Ambassador Jose L. Cuisia Jr. issues instructions to officers of the Philippine Embassy in Washington D.C. who were put on 24-hour-standby to assist Filipinos who could be affected by Hurricane Sandy which will make landfall late Monday, 29 October 2012, along the East Coast of the United States. Ambassador Cuisia has urged the more than 460,000 Filipinos along the path of what has been described as the most powerful storm to hit the mainland US to heed warnings from local authorities and stay indoors until the storm has passed. (Philippine Embassy Photo by Manny Gascon)

WASHINGTON, D.C.–The Philippine Embassy today issued an urgent reminder to Filipinos in the eastern seaboard of the United States for them to heed warnings from authorities and stay out of the way of what is feared to be one of the most devastating storms to hit the country.

Ambassador Jose L. Cuisia, Jr. at the same time reported that there were no Filipino casualties during the deadly sweep of Hurricane Sandy across the Caribbean that claimed as many as 65 lives last week.

He said Filipino leaders in Bermuda, Cayman Islands, Grenada, Jamaica, Haiti, Turks and Caicos, the Bahamas and Trinidad and Tobago have informed the Embassy that all their members are accounted for.

Ambassador Cuisia issued the new reminder shortly before Hurricane Sandy starts wreaking havoc along a wide swathe of the East Coast that would affect more than 60 million people, including an estimated 460,000 Filipinos.

“What is barreling towards us is one of the most powerful storms to strike the US mainland,” Ambassador Cuisia told members of the Filipino-American community in the fourth advisory issued since 28 October.

“Ondoy is nothing compared to the devastation that Hurricane Sandy is expected to unleash,” the envoy said, referring to the powerful typhoon that struck Manila in 2009 and which left more than 700 people dead and billions of pesos in damage.

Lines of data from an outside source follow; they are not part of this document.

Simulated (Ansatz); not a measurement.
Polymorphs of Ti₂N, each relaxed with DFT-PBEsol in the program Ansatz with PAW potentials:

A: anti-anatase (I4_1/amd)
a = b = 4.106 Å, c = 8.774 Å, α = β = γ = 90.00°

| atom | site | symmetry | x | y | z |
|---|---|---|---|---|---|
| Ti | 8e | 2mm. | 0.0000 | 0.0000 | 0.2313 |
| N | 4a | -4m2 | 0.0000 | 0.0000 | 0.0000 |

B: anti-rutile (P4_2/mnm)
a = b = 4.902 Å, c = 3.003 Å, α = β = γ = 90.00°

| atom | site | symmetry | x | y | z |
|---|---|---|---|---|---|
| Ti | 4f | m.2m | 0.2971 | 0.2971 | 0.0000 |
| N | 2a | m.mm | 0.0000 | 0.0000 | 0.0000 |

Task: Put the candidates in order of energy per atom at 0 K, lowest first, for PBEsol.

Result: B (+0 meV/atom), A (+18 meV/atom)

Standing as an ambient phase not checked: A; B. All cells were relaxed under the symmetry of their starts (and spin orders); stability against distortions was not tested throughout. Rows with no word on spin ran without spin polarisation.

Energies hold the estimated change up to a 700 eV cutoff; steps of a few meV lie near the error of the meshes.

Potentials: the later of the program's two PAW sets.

Ambassador Jose L. Cuisia Jr. (Philippine Embassy Photo by Manny Gascon)

“As the situation here in the East Coast would only get worse, I would like to underscore the urgent need for Filipinos, particularly in the New York and New Jersey areas, to stay indoors until US authorities declare that the danger posed by Hurricane Sandy is over,” the envoy said.

He said Filipinos should have stocked up food and other provisions by now as authorities expect as many as 10 million people in more than 13 states to be affected by power outages that could last several days.

Ambassador Cuisia said weather forecasters expect the superstorm, with its 90-mph winds, to gain strength once it makes landfall near Cape May in New Jersey early Monday evening. It is expected to trigger 11-foot-high storm surges that would result in massive flooding in New York and other coastal areas.

He said that while the Embassy and the Consulate General in New York suspended their operations on Monday, they are manned by essential staff who were placed on 24-hour standby to render assistance to affected Filipinos.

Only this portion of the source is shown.